Do our oath-taking officials have any fiduciary responsibility to taxpayers?
Apparently corporate contract law trumps all civic responsibility for our elected and appointed officials.
I recall how soldiers were sent for extended tours of duty in Iraq despite contractural promises that they had completed their service.
It's interesting how and when our government decides to follow the law.
The populist citizen's stimulus. As credit access. The rich get cash, the rest get debt.
EZ TERMS BUY NOW NO ONE REFUSED NO PAYMENTS UNTIL... .
Maybe we've progressed from Bryan's day, but this latest attempt feels as dated to me as the stimulus packages' imitation of FDR's alphabet agencies for delivery. Is this yet more outdated economic technology?
Bryan spoke of the income tax--an early attempt for the federal government to quantitatively deal directly and quantitatively with individual citizens. FDR offered direct individualized stimulus with SS checks and, later, ration coupons that coulda shoulda had a market value.

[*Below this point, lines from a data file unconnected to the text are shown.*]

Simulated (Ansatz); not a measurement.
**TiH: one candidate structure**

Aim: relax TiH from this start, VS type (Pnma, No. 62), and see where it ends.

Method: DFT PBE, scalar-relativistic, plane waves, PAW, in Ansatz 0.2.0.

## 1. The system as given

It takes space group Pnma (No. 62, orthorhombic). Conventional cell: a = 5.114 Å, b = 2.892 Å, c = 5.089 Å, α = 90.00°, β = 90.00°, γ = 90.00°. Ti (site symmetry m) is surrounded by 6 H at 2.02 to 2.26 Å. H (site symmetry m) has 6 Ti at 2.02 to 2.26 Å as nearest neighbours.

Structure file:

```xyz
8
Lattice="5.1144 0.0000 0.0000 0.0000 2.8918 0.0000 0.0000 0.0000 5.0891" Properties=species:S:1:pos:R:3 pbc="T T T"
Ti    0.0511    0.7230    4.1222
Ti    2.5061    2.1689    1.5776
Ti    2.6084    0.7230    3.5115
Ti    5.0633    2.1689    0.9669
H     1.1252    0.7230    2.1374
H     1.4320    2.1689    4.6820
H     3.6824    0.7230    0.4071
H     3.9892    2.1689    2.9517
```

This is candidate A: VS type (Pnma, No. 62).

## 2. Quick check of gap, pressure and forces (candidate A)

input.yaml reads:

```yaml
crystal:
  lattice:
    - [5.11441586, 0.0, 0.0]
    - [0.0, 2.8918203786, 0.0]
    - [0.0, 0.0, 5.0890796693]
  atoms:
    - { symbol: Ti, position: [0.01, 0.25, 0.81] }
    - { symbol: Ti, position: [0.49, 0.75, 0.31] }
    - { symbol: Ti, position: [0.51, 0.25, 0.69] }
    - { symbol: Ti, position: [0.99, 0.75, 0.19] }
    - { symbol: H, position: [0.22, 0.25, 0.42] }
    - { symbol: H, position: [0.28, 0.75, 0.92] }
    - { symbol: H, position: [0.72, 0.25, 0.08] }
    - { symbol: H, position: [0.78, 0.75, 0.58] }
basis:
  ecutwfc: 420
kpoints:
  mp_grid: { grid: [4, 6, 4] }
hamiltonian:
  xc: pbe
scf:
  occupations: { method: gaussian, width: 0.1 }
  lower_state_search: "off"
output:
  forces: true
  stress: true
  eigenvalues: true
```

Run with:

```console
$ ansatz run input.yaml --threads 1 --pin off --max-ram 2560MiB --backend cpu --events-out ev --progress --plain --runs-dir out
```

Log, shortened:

Rather than start citizens off with ever more enticing debt, there is no reason Obama can't just paypal us all a chunk of money. Or better, open those accounts he talks about but with a hefty inital payment. And a cap and trade account to boot.
If this government is so gung ho on inflation, why not make us individuals creditors rather than debtors? Why share the credit wealth only with the wealthy?
Why can't we be American citizens rather than global peons to Wen Jiabao, AIG, and OPEC?
Somewhere, Bill Clinton is snickering in delight, FDR has let his cigarette droop in dispair, and Bryan has taken up drinking and declared "well I'm a monkey's nephew."
That was an accident. The meek text shall inherit the windy post.
In a previous letter I suggested that our economic policies had started to smell like knee-high sweat socks--bad economy, threat of high inflation. If stagflation happens, the next step will likely be tight monetary policy--and conservative politics-- in reaction to the inflation we've created to deal with the current crisis of capital concentration.
We're on a more precarious see-saw than the 70s, though. It's not hard to imagine over-reactions as the Obama administration continues to refuse to base the recovery on help to low-level economic actors and continues to shelter elite monopolies and oligarchies. The fulcrum of that see-saw is the shifting, chaotic nature of the global economy. And the whole playground is built on the quicksand of bad/no environmental policy.